Real estate agent Caleb Paterson says the country is seeing increased interest from ultra-high-net-worth individuals, particularly from the United States and Canada, who are looking to secure short-term leases in multimillion-dollar homes, while they wait for clarity around new investor visa pathways and possible amendments to the foreign buyer ban.
According to latest REINZ data, there is a growing glut of premium homes languishing on the market, with median days to sell in Auckland of properties valued at $3.5 million rising from 42 days in March 2024 to 64 days in March 2025 listings. In Queenstown, days to sell for luxury listings have climbed even higher, reaching 95.
“These are clients who could buy a home tomorrow if they were allowed,” says Caleb, founder of Paterson Luxury Real Estate. “They’re testing the waters, sometimes paying $20,000 to $30,000 a week to rent properties that fit their lifestyle and long-term ambitions.”
He says the dynamic is reshaping how vendors approach the luxury market, with many now embracing a ‘try-before-you-buy’ model as a way to attract offshore tenants and potentially convert them into future buyers.
He says New Zealand Trade and Enterprise has reported a 700 per cent increase in the number of people visiting the Active Investor Plus Visa application page, compared to the older version of the visa at the same time last year.
Caleb says he was approached by a premium rental firm wanting to match investors with properties after being unable to meet demand.
“While there is a surplus of rental properties at the lower end of the market, high net worth individuals have very specific accommodation requirements, and there is not enough suitable rental stock in the traditional market.
“This unmet demand has led to the development of a hybrid model, which is injecting hundreds of thousands of dollars into the economy each week.
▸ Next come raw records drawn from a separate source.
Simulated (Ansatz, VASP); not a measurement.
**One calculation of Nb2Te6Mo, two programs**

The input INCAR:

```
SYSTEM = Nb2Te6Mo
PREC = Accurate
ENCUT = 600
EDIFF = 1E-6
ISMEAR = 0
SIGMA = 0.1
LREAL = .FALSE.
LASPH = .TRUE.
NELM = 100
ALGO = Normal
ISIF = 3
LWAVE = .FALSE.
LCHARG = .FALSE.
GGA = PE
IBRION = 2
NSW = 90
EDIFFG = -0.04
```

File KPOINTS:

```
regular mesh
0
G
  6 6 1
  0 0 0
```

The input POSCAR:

“Traditionally, these homes would be listed for sale and sit idle while owners waited for the right buyer. But with the market stagnating in recent months we’re now seeing more owners open to short-term rental agreements, particularly as these international clients are happy to pay well above local market rates.
“We’ve got vendors who previously would never have considered renting their home now proactively asking us to place it with international clients for six to 12 months. If the foreign buyer ban is lifted, we expect many of these tenants will put in an immediate purchase offer on these homes,” he says.
Caleb says the shift comes amid rising uncertainty in key offshore markets.
He says many of his Canadian clients are seeking to exit due to proposed wealth taxes and capital gains reforms, while American buyers are increasingly motivated by political instability and upcoming elections.
“Some are saying they just don’t want to live under another Trump presidency. Others have had New Zealand on their radar for a while and the current visa discussions have reignited that interest,” he says.
Half of Caleb’s current listings – which include homes valued between $8 million and $20 million – are now available for rent, and many are receiving multiple enquiries before even hitting the open market.
“The demand is there, but the ability to purchase still isn’t and that’s what is driving this surge in ultra-luxury rentals.
“We’re also seeing foreign exchange rates playing a role – with the NZD falling to its lowest point against the greenback in the past decade early this month, it’s extremely favourable for these buyers, so what looks expensive locally can actually feel like a bargain to someone arriving from California or Toronto,” he says.
Caleb says some owners have seen rental returns more than triple what the domestic market would offer, particularly when facilitated through high-end rental agencies.
He says while one home might fetch $2000 a week in the traditional market, it could rent for $6000–$7000 through private arrangements with vetted international tenants.
“There’s a lot of wealth sitting in our homes that isn’t being unlocked because we’ve frozen out foreign investment. Opening a pathway for buyers at the $5 million-plus level could drive a major reinvestment cycle and ease pressure across the market,” says Caleb.
He believes now is the perfect time for the Government to remove the current uncertainty preventing downsizers from moving to the next stage in their life.
“We’re coming into winter, which is typically a quiet time, and without clarity, we’re seeing people sit on their hands. I’ve had Kiwi clients walk away from retirement village agreements because they can’t sell their homes, and that’s clogging up movement across every tier of the market.
“A typical high net worth downsizer will reinvest most of the proceeds from the sale of a $5m plus home in local businesses as they look to build their retirement incomes.
“Letting high-value buyers into the country not only stimulates the property sector it also brings in capital, supports tradespeople and helps unlock the next stage of the housing cycle. If this is done right there will be a transfer of wealth that benefits New Zealand down the track,” he says.